Obama’s evasion will likely spur public suspicions that White House officials knew about, or even supported, the IRS targeting.

When asked about a special prosecutor, Obama said he would work with investigations begun by Congress and the Department of Justice.

“Between those investigations, I think we will be able to figure out exactly what happened … and we’re going to be able to implement steps to fix it. And that, ultimately, is the main priority that I have,” he said.

“I have complete confidence in Eric Holder as attorney general,” he said in response to a question about the simultaneous scandal over the department’s investigation of phone calls by reporters working for The Associated Press news agency.

Special prosecutors are appointed by the attorney general, not by Congress.

A special prosecutor would be a political nightmare for the White House, because the prosecutor would have the ability to investigate many people and offices to see if they knew — or even aided — the IRS actions.

IRS officials and media outlets have described suppression of conservative political groups, including tea party and pro-life groups, as well as suspected targeting of donors, activists and even at least one GOP political candidate.

The scandal is dangerous to Obama, partly because it bolsters public worries about his plans for expanding government.

The scandal has also influenced media coverage and generated wave of articles and TV clips that show tea party groups in a complimentary light.

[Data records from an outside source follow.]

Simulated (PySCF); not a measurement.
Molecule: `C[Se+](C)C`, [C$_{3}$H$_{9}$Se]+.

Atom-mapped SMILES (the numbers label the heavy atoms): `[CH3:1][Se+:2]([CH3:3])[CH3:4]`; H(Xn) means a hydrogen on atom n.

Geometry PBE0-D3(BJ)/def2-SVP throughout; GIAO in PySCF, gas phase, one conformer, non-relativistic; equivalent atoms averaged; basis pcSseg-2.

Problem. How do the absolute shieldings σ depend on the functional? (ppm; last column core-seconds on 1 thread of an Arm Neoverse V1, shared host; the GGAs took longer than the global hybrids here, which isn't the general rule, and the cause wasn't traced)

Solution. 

Media outlets have become increasingly skeptical toward the administration.

During the press conference, for example, a reporter asked Obama if the scandal made him look like President Richard Nixon, who was forced from office amid multiple scandals, including the White House’s use of the IRS to target political rivals.

“I’ll let you guys engage in those comparisons,” Obama said testily. “And you can go ahead and read the history, I think, and draw your own conclusions.”